There are rare mornings in the cove when my half-waking to a new day dawns in utter silence. For a blissful few moments, nothing stirs. No planes take off from across the bay at T.F. Green, their rumbling departures amplified by the acoustics of water and sky. No cars start in their driveways, idling in the cold, before coming and going along the narrow streets of the neighborhood. No garbage trucks clatter. No utility vehicles beep. No doors slam. The relentless screeching of the everyday manmade world hasn’t yet found its voice.
I thought of that this morning, when rain drummed against the windows, making its own pleasant waking music. For I have no quarrel with the wind or waves, thunder or rain, birdsong or even foghorn – one of the few human-created sounds that works in harmony with nature. There are noises that I welcome, so long as I am able to shut off the buzzing alarm before it begins its daily banshee call. But I’ve learned to appreciate any lingering silence wherever and whenever I find it.
In an interview with The Sun magazine, acoustic ecologist Gordon Hempton said that there may be only a dozen places in the country where a person can sit for 20 minutes without hearing a plane fly overhead or some other manmade noise. And Rhode Island isn’t one of them.
Examples are legion. Even my favorite places, such as the woods behind Hundred Acre Cove in Barrington, where the toll for moving through meditation and scenery is enduring a steady soundtrack of dull, distant traffic relentlessly motoring back-and-forth along the Wampanoag Trail, resounding across the water like a dying dentist’s drill. I went there on Saturday, before going to the library, where I found a seat in the “designated quiet area” next to two people who talked incessantly for two solid hours. Remember when whole libraries were “designated quiet areas?” How long before we have to start designating quiet areas in forests and churches?
My annual camping trip in the Maine woods used to end every night with the distant sound of the crashing waves against the rocks and the occasional disturbance of drunken harmonica or nearby bursts of laughter around the fireplace. Now, however, it is a constant parade of remote vehicle doors opening and locking. Where once there were ravens, now there are ring tones; owls in the pines have given way to car alarms.
As I type these words, another siren wails down High Street in Wakefield. The sirens are everywhere, even in once sleepy South County. I hear them constantly, whether jogging the bike path in Barrington, playing tennis at Hope High School in Providence, or spraying golf balls at Windmill Hill in Warren. These days, even recreation and reverie are merely fleeting pleasures between sirens; the cry of emergency is the default sound setting of civilization.
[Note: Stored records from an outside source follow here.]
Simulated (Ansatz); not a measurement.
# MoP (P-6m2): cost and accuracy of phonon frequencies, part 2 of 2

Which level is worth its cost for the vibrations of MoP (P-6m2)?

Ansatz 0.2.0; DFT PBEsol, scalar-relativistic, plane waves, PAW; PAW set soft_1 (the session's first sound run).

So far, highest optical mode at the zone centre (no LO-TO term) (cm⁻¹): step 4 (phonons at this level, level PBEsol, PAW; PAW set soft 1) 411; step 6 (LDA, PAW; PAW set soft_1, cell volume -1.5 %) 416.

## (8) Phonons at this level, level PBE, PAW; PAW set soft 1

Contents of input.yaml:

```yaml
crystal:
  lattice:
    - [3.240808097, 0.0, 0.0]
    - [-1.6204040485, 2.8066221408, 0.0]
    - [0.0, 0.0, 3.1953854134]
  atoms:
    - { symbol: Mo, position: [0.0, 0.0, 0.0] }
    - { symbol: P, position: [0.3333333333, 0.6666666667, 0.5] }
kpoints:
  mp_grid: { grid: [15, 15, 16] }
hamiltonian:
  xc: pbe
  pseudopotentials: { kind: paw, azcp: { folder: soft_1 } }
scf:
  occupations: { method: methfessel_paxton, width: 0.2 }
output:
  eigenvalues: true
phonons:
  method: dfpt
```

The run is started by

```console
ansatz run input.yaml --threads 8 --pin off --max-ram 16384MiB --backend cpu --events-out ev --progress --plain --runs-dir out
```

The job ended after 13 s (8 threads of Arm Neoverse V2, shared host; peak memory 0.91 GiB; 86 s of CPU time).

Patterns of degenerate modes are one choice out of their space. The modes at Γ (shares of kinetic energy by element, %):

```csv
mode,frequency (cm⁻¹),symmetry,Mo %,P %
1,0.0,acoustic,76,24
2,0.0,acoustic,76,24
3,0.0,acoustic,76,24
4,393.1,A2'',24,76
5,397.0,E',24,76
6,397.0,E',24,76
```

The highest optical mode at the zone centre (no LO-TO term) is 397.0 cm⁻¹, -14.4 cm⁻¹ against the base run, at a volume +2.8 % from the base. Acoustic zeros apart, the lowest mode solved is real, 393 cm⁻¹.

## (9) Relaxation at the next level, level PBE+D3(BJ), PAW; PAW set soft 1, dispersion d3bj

Hempton makes the point that all places once had a unique sonic identity, but everywhere people live now sounds like traffic. Artist Bill Fontana’s much-maligned sound installation of Rhode Island birdsong at the Kent County Courthouse makes this point rather eloquently. In the sprawl of Route 2, the birds that once sang these songs have been driven out – grasses and trees supplanted by concrete, wildlife replaced by chrome and engines. In this kind of world, the honking goose has become more invasive than the honking cab.
So is there a place in this state, outside of perhaps Block Island, where human sound rarely if ever intrudes? Where is your favorite quiet place in Rhode Island?